Wednesday, May 23, 2012

When the Chihuahuas Out Drink You

When the Chihuahuas out drink you (and then nip at your heels), then you know it is too much...Patron...tobacco...sleep deprivation...life and you lay your head on the table as the world spins then you puke (puke?) all conflict in to the ether world, pouring your brains for this misanthrope Chihuahua (who talks back, that fucking bastard) and says, "Beware of the pregnant woman. She wants your cock." Ah, thank you, Mr. Chihuahua, what a wise Chihuahua, then he and his friends nip at your heels and you think, By God! He's Fucking Right! Beware of the pregnant woman (she wants your cock), get some sleep (Goddammit!), stop this world from spinning, take a breath, calm down, play some music, love someone...this is what you learn when the Chihuahuas out drink you.

Thursday, May 17, 2012

Not Having a Personal Assistant

Not having a personal assistant, privy to my every whim, is a good thing because otherwise, without time to process my thoughts, every stupid idea would be a wish automatically fulfilled. You would then see me strung out in a gutter, fetal position, talking to non-existent chipmunks and inventing new languages. Or naked in the alps, rolling in mud, falling in love with bears. Or tied to an extended diamond cross while an elderly woman whips me and spits in my face. Yes, it is a good thing I do not have a personal assistant because, if I did, instead of writing this, I'd be summoning my old self from that welcomed grave.

Saturday, May 12, 2012

My Car Smelled of Cigarettes and Vomit

My car smelled of cigarettes and vomit so I bought a liquid air freshener but the stench was too strong (and the freshener melted onto my dashboard) and now my car smells of "crescent wind" (or whatever the hell that stupid air freshener was called). Failure. Upon entering my car, therefore encountering that awful smell, I thought that I should've learned to play bass and joined a Punk band and traveled the world singing songs about being a queer anarchist. I would fall in love with a Heroin Hot Heroine and we would Fight all Social Norms and get high until we die, simmering stars into the "crescent wind" (or whatever the hell that stupid air freshener was called) but instead I am cleaning liquid goo off of my dashboard wishing that my car merely smelled of cigarettes and vomit.

Tuesday, May 8, 2012

Terror in Her Eyes

Terror in her eyes, she told me...how...the government ("el gobierno") killed people ("asesinaron gente") and she does not know ("y no conozco") where the dead bodies are ("donde esta los cuerpos"). I knew this. I had read this. I was at once (oh conceited me) proud that I could understand her (my Spanish is improving) but then I saw the terror...in her eyes. "Es terrible," I said, and she agreed. "Pinochet...terrible."

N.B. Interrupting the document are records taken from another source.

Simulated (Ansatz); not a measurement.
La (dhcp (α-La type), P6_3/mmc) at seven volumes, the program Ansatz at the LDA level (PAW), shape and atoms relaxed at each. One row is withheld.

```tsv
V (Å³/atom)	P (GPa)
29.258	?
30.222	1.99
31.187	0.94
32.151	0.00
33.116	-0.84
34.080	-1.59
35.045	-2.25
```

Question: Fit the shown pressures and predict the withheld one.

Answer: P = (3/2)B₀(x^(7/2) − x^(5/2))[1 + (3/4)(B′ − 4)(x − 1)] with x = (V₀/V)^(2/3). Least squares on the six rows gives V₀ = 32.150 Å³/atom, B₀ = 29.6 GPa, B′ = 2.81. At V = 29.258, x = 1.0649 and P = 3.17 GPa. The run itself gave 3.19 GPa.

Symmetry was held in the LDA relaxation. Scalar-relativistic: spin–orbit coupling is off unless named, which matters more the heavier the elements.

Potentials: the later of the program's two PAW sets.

Later, as I lay in bed, I could not sleep. Am I so nihilistic to believe that those killed (disappeared) individuals, nameless now, never existing, are lost to the entrails of destruction. Kundera would certainly say that they were wiped out (or the memory of them was) but that the trauma is still present. The dead live forever in trauma. Such a concept is troubling--that one's eternity is captured in trauma. Such a concept makes me feel unlucky to have been born.